As an example, consider the phrase `analysed corpora', which might be tagged as follows

<w ana=VVD>analysed</w>
<w ana=NN2>corpora</w>

Morpho-syntactic analyses of this kind are relatively commonplace and well understood, so that (in this particular case) the encoder may feel that no further documentation or validation of the codes VVD or NN2 is needed. Indeed, if the encoder had chosen to use the type attribute to categorize each <w> element, no further validation would be possible, since the TEI scheme does not currently validate values of the type attribute, as noted above. Since however, the ana attribute has been used, and since this mechanism is intended to support rather more ambitious and complex forms of categorization, we assume that the encoder in this case wishes to do rather more than simply associate an opaque or undefined code with each <w> element.

As a first step, the encoder is required to provide somewhere in the same SGML document an element bearing the identifiers specified. This could, of course, be any type of element, but TEI recommended practice is to use an element in which the meaning or function of the code can be documented. The simplest way of achieving this is with an <interp> element, as follows:

<interp id=VVD value="past tense adjectival form of lexical verb">
<interp id=NN2 value="plural form of common noun">

In many cases, the string used to identify the particular category to which some component of a corpus text is assigned will be an arbitrary code rather than a recognizable name. Corpus builders tend however to choose codes which have some significance, to a human reader if not to a computer. For example, in the BNC, the code NN1 is assigned to tokens classified as singular common noun, while the code NN2 is assigned to tokens classified as plural common noun. From a formal point of view, this code might be better regarded as combining a word class code (NN) with a number indicator (1 or 2); however, from the encoding point of view, the codes NN1 and NN2 are not decomposable.
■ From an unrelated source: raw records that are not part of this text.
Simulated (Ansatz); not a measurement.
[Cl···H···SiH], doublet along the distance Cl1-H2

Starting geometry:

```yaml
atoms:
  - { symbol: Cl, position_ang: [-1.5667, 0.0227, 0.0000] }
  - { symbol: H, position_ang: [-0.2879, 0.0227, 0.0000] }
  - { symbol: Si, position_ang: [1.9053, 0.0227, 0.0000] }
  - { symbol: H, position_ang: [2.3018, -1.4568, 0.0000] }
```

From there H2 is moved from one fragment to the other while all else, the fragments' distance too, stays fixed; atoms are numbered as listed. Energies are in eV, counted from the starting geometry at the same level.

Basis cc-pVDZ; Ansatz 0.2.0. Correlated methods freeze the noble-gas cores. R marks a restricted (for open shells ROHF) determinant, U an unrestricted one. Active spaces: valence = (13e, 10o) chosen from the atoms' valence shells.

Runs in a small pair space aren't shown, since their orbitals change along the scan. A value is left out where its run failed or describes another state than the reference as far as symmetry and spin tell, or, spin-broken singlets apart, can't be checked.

To represent explicitly this implicit hierarchy of terms, the TEI scheme also allows for interpretative categories to be grouped hierarchically, using the <interpGrp> element. Thus, one could construct a typology of word class codes along the following lines:

<interpGrp id=NN value="common noun">
<interp id=NN1 value="singular common noun">
<interp id=NN2 value="plural common noun">

The hierarchy could obviously be extended by nesting groups of the same kind. We might for example mark the grouping of common (NN) and proper (NP) nouns in the following way:

<interpGrp value="nominal">
<interpGrp id=NN>
<interp id=NN1 value="singular common noun">
<interp id=NN2 value="plural common noun">
<interpGrp id=NP>
<interp id=NP1 value="singular proper noun">
<interp id=NP2 value="plural proper noun">

Alternatively, and with more delicacy, one could unbundle the linguistic interpretations entirely by regarding them as a set of typed feature structures. The feature structure notation developed by the TEI is of considerable richness and delicacy, and permits the representation of a very wide range of structures, not limited to the simple hierarchies provided by the SGML mechanisms outlined so far. A full description is beyond the scope of the present paper, but the following brief indication may be helpful. (The interested reader is referred to the relevant chapter of the TEI Guidelines, or to Langendoen and Simons 1995, which provides a useful introduction.)

A feature, in this scheme, is defined as a pair, comprising a name and a value. The latter may be one of a defined set of value types, including boolean (plus or minus), numeric, string (an unclosed set of values), symbol (one of a defined set), a feature structure, or a reference to one. A feature structure is a named combination of such features, ordered or unordered.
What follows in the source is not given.